Friday 18 May 2012

Byron Bay Birthday

At the tender age of 17 I went through a serious phase of style psychosis. I believed, with all my being, that I looked AMAZING when I wore a men's corduroy shirt, steel toed construction boots (purchased second hand, and about 3 sizes too big), and a crocheted Rasta beret.  You know, the bright red/yellow/green ones that are meant for Carribean men to be able to stuff their dreads in.  I did not get the memo that they were not intended for 5 foot nothing white Jewish girls with stick straight hair. As I tripped my way around town (those boots were MASSIVE on me), I thought I was miss THING.  Luckily, I was well equipped to weather the disaster, having  made it through the safety-pin-tapering era and the bleach-brand-new-jeans-till-they-nearly-disintegrate period relatively unscathed. 

My poor mother.  Good on ya, mom, that's all I'll say.  I hope I'll be as calm if I have to stand back and watch Little J destroy a brand new pair of pants by chopped them up and pinning them back together some day.

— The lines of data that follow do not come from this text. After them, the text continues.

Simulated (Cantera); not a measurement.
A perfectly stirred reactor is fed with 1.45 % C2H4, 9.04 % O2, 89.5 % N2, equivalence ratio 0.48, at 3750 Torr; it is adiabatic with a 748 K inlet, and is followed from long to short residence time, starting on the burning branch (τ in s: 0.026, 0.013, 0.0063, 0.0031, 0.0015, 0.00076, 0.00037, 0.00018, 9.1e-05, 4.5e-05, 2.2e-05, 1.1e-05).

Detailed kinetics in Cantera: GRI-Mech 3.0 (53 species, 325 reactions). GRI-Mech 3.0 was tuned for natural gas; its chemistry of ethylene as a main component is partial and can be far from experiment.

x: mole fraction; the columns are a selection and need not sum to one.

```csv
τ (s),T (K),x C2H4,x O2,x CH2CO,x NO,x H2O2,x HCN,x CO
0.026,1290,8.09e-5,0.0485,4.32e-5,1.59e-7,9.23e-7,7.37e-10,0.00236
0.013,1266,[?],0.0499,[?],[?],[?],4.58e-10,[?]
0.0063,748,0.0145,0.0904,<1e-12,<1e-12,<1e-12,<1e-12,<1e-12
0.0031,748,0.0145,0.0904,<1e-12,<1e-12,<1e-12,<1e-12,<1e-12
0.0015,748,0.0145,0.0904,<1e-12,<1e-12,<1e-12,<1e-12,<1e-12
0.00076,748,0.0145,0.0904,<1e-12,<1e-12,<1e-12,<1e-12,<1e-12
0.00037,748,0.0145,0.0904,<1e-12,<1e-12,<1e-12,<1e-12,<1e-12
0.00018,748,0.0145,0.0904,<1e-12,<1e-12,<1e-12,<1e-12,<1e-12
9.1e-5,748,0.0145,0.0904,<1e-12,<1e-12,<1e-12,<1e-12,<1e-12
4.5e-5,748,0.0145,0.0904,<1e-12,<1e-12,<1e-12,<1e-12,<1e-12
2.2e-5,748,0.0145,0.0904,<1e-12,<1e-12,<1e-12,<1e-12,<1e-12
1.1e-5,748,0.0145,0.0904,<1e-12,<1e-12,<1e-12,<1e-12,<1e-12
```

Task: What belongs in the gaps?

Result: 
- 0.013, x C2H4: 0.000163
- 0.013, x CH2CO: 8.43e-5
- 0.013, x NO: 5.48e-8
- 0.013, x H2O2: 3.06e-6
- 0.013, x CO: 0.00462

I suppose things have changed just a bit, now that I'm 36.  But the dreadlocked rasta still resides in me somewhere.  And so, in celebration of my birthday this year, we made the pilgrimmage to Byron Bay, a beach town just south of the Gold Coast.  Byron is one of those places whose reputation preceeds it.  It started out as a hippy hamlet on a gorgeous stip of beach, and although it's pretty commercialized now (and super expensive), it has managed to maintain much of that alternative spirit.  The moneyed set may come to visit, but, like, they're not really experiencing it, man. To do that, you need to be one of the stinky, bearded van dwellers who congregate in Byron to surf and have their chakras healed.  I so would have taken up with them back in the day.

M. was a rockstar driving us there in a car with the steering wheel on the opposite side, and on the wrong side of the road.  He even navigated highway  roundabouts, and only turned on the windshield wipers instead of the turn signal about 10 times.

Our weekend there was less idyllic weather wise--it literally poured, and I mean POURED buckets of rain, from pretty much the moment we arrived, until about an hour before we left.  We stayed in a fun tiny little cottage, and rather than let the rain spoil our entire weekend, we decided to just accept it, be silly, and have a great time anyway.  We went for drives to see the gorgeous countryside, visited the famous lighthouse (the most easterly point in Australia), and ate some of the best food on this trip.  It really was a special weekend, and I feel so lucky to have shared it with my sweet little family.